As you might have already noticed, I am now running this site with a SSL certificate provided by Let’s Encrypt. Formerly only enabled to another domain hosted here.
For those who don’t know Let’s Encrypt, it’s a free automated, and open certificate authority. You can literally have a SSL certificate on your hosting in minutes.
You can easily install it with the following instructions. Keep in mind that the instructions are for Ubuntu 14.04, so some steps may differ.
Install Let’s Encrypt client.
Download the script and make it executable:
cd /usr/local/sbin
sudo wget https://dl.eff.org/certbot-auto
sudo chmod a+x /usr/local/sbin/certbot-auto
Check your package manager for letsencrypt. Ubuntu 16.04 already have it.
Obtain the certificate.
To generate the certificate the client will create a temporary file on your webroot. You need to allow the access to the file adding the following to your nginx server block configuration:
location ~ /.well-known {
allow all;
}
After that, restart your nginx and run the following command:
certbot-auto certonly -a webroot --webroot-path=/var/www/yourwebroot -d yourdomain.com -d www.yourdomain.com
Don’t forget to change your webroot-path and your domain. If needed, add any other sub domain after the -d yourdomain.com. At the prompt insert your e-mail and, after read, accept the agreement.
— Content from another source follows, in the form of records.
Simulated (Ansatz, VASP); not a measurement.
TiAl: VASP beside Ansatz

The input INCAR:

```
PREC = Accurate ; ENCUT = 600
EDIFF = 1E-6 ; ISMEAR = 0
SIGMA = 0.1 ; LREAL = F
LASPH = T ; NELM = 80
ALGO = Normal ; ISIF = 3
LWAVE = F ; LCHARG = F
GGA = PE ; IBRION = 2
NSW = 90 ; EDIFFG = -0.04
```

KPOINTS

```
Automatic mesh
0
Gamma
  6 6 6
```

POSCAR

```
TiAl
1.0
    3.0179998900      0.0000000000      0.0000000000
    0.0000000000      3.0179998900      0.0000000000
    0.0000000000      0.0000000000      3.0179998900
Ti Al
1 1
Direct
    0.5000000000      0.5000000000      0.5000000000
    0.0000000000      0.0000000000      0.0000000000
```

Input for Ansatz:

You will end up with a set of four .pem files.
Set up nginx with SSL.
Edit your nginx configuration file again, you may now remove that .well-known mentioned earlier. Also remove the listen 80 portion.
listen 443 ssl; #listen 80; server_name www.yourdomain.com yourdomain.com; ssl_certificate /etc/letsencrypt/live/yourdomain.com/fullchain.pem; ssl_certificate_key /etc/letsencrypt/live/yourdomain.com/privkey.pem;
To redirect all your http traffic to https you should add this server block before the above:
server { listen 80; server_name www.yourdomain.com yourdomain.com; return 301 https://$host$request_uri; }
Restart nginx again and test to make sure everything is working as expected.
Set up auto-renewal.
The certificate expires within 90 days, you can run the command certbot-auto renew to perform the renewal of the certificate. However, it will only renew if it’s 30 days away or less to expire. So you can create a cronjob to run every week without any problem.
Edit your crontab and insert the following entries:
30 2 * * 1 /usr/local/sbin/certbot-auto renew >> /var/log/le-renew.log
35 2 * * 1 /etc/init.d/nginx reload
A log of the output of certbot-auto renew will be available in the path shown above.
Conclusion:
Easy to install and maintain. You can also improve it using a strong encryption.